A festival of Shakespearean midsummer nights at Prague Castle
Prague Castle has been the dramatic setting for the Summer Shakespeare Festival now for eleven years. It was former president Vaclav Havel, himself a celebrated playwright, who thought that The Bard's work might best be experienced there, on a midsummer night. From a single production of Romeo and Juliet in the summer of 1994, the festival has become a major cultural event.
Romeo and Juliet was the very first play to be performed at the Summer Shakespeare Festival. The Czech translation of the classic tale of star-crossed lovers was that of the distinguished dramatist Josef Topol. But the labour of love soon became the domain of Prof Martin Hilsky, the country's best-known translator of Shakespeare, whose original tribute to the court jesters and other noble fools premiered this season.
Festival spokeswoman Magdalena Bicikova:
"This summer we celebrate the eleventh year of the Summer Shakespeare Festival and we have a record number of titles. We have already five titles and three of them are premieres. We have one production of Twelfth Night and we have also one Slovak production, Merchant of Venice, Romeo and Juliet, and Hamlet...
This year's festival opened with a special performance written by Martin Hilsky, called "Shakespeare's Fools" It's a thematic evening, focused on the most humorous characters to be found in Shakespeare's plays. The subject matter has long held Prof Hilsky's interest.
"When I started translating Shakespeare I loved the comedy language and the Fools were always a great challenge - the whole gallery of Shakespearean fools - and they still interest me very much. The fool is a kind of commentator, an observer of human behaviour and so on. It's not merely a 'funny' character, it's much more than that. And these are all matters of interpretation - it's fascinating to shape - by words - the characters, because they are after all, made of words. All of them."

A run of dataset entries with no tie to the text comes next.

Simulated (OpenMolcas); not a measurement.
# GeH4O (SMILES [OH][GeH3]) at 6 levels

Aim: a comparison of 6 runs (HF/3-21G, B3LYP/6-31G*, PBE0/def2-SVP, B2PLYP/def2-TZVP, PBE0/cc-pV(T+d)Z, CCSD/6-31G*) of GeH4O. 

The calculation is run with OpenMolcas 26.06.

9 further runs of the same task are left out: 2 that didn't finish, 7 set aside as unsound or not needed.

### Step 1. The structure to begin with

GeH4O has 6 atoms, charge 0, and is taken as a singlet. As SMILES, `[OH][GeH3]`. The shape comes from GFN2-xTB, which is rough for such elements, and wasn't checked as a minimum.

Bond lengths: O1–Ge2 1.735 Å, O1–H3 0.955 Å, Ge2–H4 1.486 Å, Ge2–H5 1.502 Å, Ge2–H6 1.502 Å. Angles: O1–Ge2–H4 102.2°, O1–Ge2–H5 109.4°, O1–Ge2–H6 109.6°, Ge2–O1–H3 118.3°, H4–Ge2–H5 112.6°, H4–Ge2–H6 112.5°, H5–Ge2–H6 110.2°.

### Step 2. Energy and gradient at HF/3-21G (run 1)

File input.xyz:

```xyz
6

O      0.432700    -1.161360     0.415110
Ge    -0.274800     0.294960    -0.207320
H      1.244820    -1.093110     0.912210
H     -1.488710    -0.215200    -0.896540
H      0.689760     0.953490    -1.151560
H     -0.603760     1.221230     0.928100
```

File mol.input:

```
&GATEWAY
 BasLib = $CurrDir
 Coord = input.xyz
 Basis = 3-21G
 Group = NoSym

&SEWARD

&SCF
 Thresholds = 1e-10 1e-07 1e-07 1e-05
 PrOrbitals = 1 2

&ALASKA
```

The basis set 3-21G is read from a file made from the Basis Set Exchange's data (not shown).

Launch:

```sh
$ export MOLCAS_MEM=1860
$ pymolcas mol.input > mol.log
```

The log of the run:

Prof Hilsky says he always seeks to lend a 'Shakespearean energy' to his interpretations, to be as "faithful to Shakespeare" as possible.
"[Which] means in matter of verse, whenever there is blank verse there should be blank verse, a rhyme should have a rhyme in Czech, puns are difficult and I thought when Shakespeare uses his puns, more or less, at the same places Czech puns should be used... And this is really, really difficult."
Magdalena Bicikova says that a turning point for the festival came three seasons ago, with the premiere of King Lear, because it was the first heavy tragedy on the bill.
"It was a big change... we were a bit afraid that people would not accept such a heavy title, a tragedy about an old and foolish king and his three daughters. But it was a great success!"
That production also marked the triumphant return to the Czech stage of Jan Triska, a celebrated actor who had emigrated from communist Czechoslovakia in the late 1960s.
"King Lear was his big comeback. We say that Jan Triska came here as a king --as a real king -- because after 27 years or something like that he came back to the Czech theatre. There were about forty thousand viewers during that season and that's when we decided to produce [another of Shakespeare's tragedies,] Hamlet."